File and table readers#

DuckPlus mirrors DuckDB’s file readers while integrating with :class:~duckplus.duckcon.DuckCon. Each helper expects an open manager and returns an immutable :class:~duckplus.relation.Relation with cached metadata. The functions—covering file readers and extension-backed connectors—live in :mod:duckplus.io and register automatically on every DuckCon instance, so you can call them directly from the connection manager without importing the module. They intentionally avoid **kwargs so editor completions surface every DuckDB option.

from pathlib import Path

from duckplus import DuckCon

manager = DuckCon()
with manager:
    relation = manager.read_csv(Path("data.csv"), header=True)
    print(relation.columns)

Because the helpers register automatically, persisting results is just as easy when chaining to the relation-level writers:

with manager:
    relation = manager.read_parquet(Path("data.parquet"))
    relation.append_csv(Path("report.csv"))
    relation.write_parquet_dataset(
        Path("dataset"),
        partition_column="country",
    )

CSV reader#

:meth:duckplus.io.read_csv exposes DuckDB’s table-function keywords without using **kwargs so IDEs surface every option. Aliases such as delim and quote match DuckDB’s own names, and DuckPlus raises a descriptive error when both the canonical and alias form are supplied for the same argument.

Key options include:

  • columns and dtype for explicit column typing.

  • names and na_values to override column names and null sentinels.

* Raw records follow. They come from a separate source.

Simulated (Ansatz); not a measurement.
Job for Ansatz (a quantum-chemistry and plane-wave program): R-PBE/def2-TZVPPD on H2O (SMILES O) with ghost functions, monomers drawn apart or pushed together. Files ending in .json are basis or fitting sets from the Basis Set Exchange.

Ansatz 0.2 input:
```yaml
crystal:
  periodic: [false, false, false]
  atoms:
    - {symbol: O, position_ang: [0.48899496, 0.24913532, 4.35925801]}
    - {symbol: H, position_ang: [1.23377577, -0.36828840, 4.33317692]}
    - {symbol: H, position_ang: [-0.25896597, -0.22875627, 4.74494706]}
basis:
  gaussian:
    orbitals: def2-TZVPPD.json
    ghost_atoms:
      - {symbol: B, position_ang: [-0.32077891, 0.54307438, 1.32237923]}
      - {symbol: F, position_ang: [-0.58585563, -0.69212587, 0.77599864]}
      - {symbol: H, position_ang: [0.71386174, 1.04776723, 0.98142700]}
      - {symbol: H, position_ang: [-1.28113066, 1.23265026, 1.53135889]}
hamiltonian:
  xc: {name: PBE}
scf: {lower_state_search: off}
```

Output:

  • filename=True to append the absolute path of each input file.

with manager:
    relation = manager.read_csv(
        Path("transactions.csv"),
        delimiter="|",
        header=True,
        na_values=["NA", ""],
        filename=True,
    )

Pass lazy=True to stream large CSVs lazily—DuckPlus will propagate the parameter to DuckDB, allowing you to chain transformations before triggering materialisation.

Parquet reader#

:meth:duckplus.io.read_parquet mirrors DuckDB’s keyword arguments, including union_by_name, filename, and hive_partitioning. Passing a directory with directory=True loads all *.parquet files by default.

with manager:
    relation = manager.read_parquet(
        [
            Path("/data/sales_2024.parquet"),
            Path("/data/sales_2025.parquet"),
        ],
        union_by_name=True,
        filename=True,
    )

JSON, Arrow, and database connectors#

The IO module extends to DuckDB’s JSON readers, Arrow integration, and community-extension backed connectors like Excel and nano-ODBC. Each helper keeps parameters explicit so scripts remain self-documenting. Highlights include:

  • :func:duckplus.io.read_json for line-delimited JSON, with maximum_depth and format options mirroring DuckDB’s table function.

  • :func:duckplus.io.read_arrow for zero-copy reads from Arrow datasets or pyarrow.dataset.Dataset objects.

  • :func:duckplus.io.read_odbc_query and :func:duckplus.io.read_odbc_table for nano-ODBC queries and scans.

  • :func:duckplus.io.read_excel for Excel workbooks, which will automatically install the excel extension when missing.

Consult the docstrings in :mod:duckplus.io for the full argument lists. When an extension is required, DuckPlus will attempt to install it automatically or raise an actionable message if the environment is offline. Call manager.apply_helper("read_csv", ...) to route through the bound helper directly, or pass overwrite=True to :meth:DuckCon.register_helper <duckplus.duckcon.DuckCon.register_helper> if you need to replace the defaults with a custom implementation.

Composing with custom helpers#

:class:DuckCon <duckplus.duckcon.DuckCon> exposes :meth:~duckplus.duckcon.DuckCon.register_helper and :meth:~duckplus.duckcon.DuckCon.apply_helper so you can wrap bespoke data sources. Register a callable that accepts the open connection, then return a DuckPlus relation to remain within the immutable flow:

def read_yaml(connection, path):
    return connection.sql("SELECT * FROM read_json(? ::VARCHAR)", [str(path)])

manager.register_helper("read_yaml", read_yaml)

with manager:
    relation = manager.apply_helper("read_yaml", Path("data.yaml"))

The returned relation captures metadata like any built-in reader, so downstream validation and schema utilities continue to work.